Legacy RegisterBlock¶
src/main/scala/sram/register.scala contains the original flat RegisterBlock
(multi-bank, single width). It is still used by standalone MMALU and SA tests
(MMALUSpec, RegisterSpec, etc.) but is not used by NCoreBackend.
RegisterBlock w_addr quirk
RegisterBlock.io.w_addr is declared as Vec(rd_banks, ...) instead of
Vec(wr_banks, ...) — a pre-existing naming inconsistency. When using this module
in test harnesses, all rd_banks entries of w_addr must be explicitly driven
(even unused write address slots) to avoid firtool "uninitialized sink" errors.

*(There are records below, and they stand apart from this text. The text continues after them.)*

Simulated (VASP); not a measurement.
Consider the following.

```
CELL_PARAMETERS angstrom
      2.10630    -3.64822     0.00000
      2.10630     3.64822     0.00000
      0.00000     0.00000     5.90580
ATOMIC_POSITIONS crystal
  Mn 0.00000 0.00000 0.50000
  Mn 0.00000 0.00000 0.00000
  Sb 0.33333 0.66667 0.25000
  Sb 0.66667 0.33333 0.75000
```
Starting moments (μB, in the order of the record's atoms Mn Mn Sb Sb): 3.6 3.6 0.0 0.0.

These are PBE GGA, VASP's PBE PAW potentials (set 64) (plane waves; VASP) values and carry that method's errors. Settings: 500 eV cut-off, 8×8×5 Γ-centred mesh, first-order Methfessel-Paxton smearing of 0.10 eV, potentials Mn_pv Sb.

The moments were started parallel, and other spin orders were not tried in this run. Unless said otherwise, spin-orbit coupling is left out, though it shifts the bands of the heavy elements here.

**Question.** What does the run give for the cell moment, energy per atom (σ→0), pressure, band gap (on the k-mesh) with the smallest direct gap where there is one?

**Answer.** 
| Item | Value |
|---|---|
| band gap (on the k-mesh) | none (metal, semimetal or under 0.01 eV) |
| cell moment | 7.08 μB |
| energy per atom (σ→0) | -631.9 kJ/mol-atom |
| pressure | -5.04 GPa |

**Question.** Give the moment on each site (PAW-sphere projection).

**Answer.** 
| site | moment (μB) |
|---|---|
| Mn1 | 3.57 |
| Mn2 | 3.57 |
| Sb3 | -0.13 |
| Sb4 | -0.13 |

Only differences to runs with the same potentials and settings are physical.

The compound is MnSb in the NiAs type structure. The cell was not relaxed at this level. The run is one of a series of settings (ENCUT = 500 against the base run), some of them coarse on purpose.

See SimpleBackend.scala for the workaround pattern.
Implemented vs Planned¶
| Lane type | VX | VE | VR | Notes |
|---|---|---|---|---|
| INT8 (S8) | ✓ | — | — | Primary VALU dtype |
| INT16 (S16) | — | ✓ | — | ARITH, LOGIC ops |
| INT32 (S32) | — | — | ✓ | MMALU accumulator; ARITH, CVT |
| FP32 | — | — | ✓ | Tier-2 IEEE754 subset |
| BF16 | — | ✓ | — | CVT only (truncation/padding) |
| BF8 E4M3 | ✓ | — | — | CVT only |
| BF8 E5M2 | ✓ | — | — | CVT only (funct7[6]=1) |
| UINT8 (U8) | — | — | — | Planned |
| FP16 | — | — | — | Planned |